More than 8,000 civilians killed in Gulf War

 BAGHDAD (AFP) — More than 8,000 Iraqi civilians were killed in
 U.S.-led air and missile strikes during the 1991 Gulf War over Kuwait,
 Iraq's ruling Baath party said Sunday.

 The party's daily, Al Thawra, said U.S. and British air raids on civilian
 targets during the six-week conflict killed 8,243 civilians, including 2,010
 women and 520 children under the age of four.

 The death toll was published on the anniversary of a U.S. strike on Al
 Amriya bomb shelter in Baghdad that Iraqi authorities said killed 403
 civilians in February 1991.

 Iraqi leaders laid wreaths at a Baghdad martyrs' monument as a 21-gun
 salute sounded in the capital and other cities around the country.

 “The continuation of U.S. raids on civilian targets shows that the United
 States is carrying on its aggression against Iraq nine years after the end of the
 war,” said Al Jumhuriya, another official daily.
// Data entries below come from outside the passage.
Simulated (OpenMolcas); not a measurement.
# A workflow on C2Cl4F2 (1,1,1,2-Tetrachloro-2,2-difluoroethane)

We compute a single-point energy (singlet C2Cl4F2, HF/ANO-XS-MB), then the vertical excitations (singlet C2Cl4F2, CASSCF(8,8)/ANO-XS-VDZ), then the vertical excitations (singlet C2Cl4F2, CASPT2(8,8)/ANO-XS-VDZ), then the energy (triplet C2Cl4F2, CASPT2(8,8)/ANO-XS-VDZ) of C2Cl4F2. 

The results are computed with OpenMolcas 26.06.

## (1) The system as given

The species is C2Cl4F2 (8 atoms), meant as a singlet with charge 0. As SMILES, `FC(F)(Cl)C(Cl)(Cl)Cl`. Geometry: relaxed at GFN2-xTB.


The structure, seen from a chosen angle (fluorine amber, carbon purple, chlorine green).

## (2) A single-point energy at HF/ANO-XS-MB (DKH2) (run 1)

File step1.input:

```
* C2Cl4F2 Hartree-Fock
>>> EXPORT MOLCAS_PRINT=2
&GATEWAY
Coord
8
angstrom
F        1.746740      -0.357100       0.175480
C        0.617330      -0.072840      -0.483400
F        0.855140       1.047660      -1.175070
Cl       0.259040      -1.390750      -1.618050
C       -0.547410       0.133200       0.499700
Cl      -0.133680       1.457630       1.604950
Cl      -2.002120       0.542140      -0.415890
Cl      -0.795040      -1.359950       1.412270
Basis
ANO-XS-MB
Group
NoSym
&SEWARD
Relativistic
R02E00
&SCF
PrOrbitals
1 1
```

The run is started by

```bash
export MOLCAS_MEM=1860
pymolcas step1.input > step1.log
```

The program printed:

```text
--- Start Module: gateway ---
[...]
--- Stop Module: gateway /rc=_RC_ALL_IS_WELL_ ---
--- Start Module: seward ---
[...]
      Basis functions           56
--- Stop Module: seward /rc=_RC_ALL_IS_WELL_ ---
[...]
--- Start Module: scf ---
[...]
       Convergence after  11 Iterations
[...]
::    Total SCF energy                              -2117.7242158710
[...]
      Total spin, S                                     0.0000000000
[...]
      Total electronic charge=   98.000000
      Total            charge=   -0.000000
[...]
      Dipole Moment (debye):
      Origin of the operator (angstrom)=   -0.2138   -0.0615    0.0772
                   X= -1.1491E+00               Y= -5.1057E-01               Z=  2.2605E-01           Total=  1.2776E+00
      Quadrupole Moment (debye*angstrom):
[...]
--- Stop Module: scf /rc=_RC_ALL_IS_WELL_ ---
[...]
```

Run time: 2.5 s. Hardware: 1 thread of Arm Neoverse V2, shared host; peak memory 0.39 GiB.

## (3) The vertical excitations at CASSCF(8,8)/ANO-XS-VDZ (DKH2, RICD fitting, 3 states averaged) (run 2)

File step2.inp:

 According to an AFP toll compiled from official Iraqi reports, a total of 159
 people have died since December 1998 in U.S. and British attacks in no-fly
 zones over southern and northern Iraq.

 Another 2,440 civilians have been killed and 7,032 injured in accidental
 explosions of bombs dating back to the Gulf War, when Iraqi occupation
 forces were driven out of Kuwait, an Iraqi weekly reported in January.